Cape Town - Experts have weighed in on Europe's largest airline Ryanair’s controversial decision requiring South Africans to pass an Afrikaans test in order to travel to the UK, saying the move bordered on racism.
Officials at the Dublin-based airline say they are using the test to avoid transporting passengers to the UK on fake passports.
But some South Africans have criticised the policy, saying that the nation officially recognises 11 languages and that many in the country do not speak Afrikaans.
The UK High Commission in South Africa tweeted on Friday that the test “is not a UK Government requirement”.
The airline does not operate flights to South Africa.
South African language authorities have also denounced the questionnaire.
Anne-Maria Makhulu, an associate professor of cultural anthropology and African and African American studies at Duke University weighed in on the matter, saying: “I think that there’s language politics here, and that that language politics is insensitive to what underlies it, which is race politics”.
The fact that Zulu is more widely spoken in the country also highlights the implications of the test, she said.
“There’s a latent assumption there about what represents South African authenticity,” she said.
But Ryanair has remained unmoved, saying the Afrikaans test helps the company protect itself from transporting people who use fake passports.
“The South African government has already warned passengers (and airlines) of the risk of syndicates selling fake SA passports, which has substantially increased cases of fraudulent South African passports being used to enter the UK. In order to minimise the risk of fake passport usage, Ryanair requires passengers on a South African passport to fill out a simple questionnaire in the Afrikaans language.”
If passengers cannot complete it, they will not be permitted to travel and will be issued a refund, the statement said.

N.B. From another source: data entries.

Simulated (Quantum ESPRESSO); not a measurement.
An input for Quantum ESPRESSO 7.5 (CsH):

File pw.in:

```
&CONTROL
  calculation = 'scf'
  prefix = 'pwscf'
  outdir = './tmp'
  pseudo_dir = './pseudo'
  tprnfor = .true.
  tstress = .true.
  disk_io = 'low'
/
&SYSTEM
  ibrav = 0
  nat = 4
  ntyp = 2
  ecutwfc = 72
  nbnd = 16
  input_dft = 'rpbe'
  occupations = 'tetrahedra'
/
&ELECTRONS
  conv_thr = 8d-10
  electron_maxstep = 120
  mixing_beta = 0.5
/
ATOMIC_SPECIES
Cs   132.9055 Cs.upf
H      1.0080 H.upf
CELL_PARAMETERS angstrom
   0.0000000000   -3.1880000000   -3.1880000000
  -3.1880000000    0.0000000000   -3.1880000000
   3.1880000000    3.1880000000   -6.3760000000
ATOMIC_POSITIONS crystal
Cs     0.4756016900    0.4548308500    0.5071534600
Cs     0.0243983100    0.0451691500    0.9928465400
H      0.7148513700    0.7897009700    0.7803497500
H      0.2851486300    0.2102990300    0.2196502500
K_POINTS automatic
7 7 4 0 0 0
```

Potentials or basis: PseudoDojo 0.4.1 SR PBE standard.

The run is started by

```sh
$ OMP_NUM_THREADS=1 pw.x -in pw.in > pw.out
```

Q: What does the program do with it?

Andries W. Coetzee, a professor of linguistics and the director of the African Studies Centre at the University of Michigan, said it made no sense to use Afrikaans as a measurement of whether someone was South African or not.
“If you are a Black citizen of South Africa who came of age and went to school after 1994, chances are that you don’t know Afrikaans because you don’t have to know Afrikaans,” Coetzee said.
He called Ryanair’s policy “colonial, discriminatory and just unjustified.”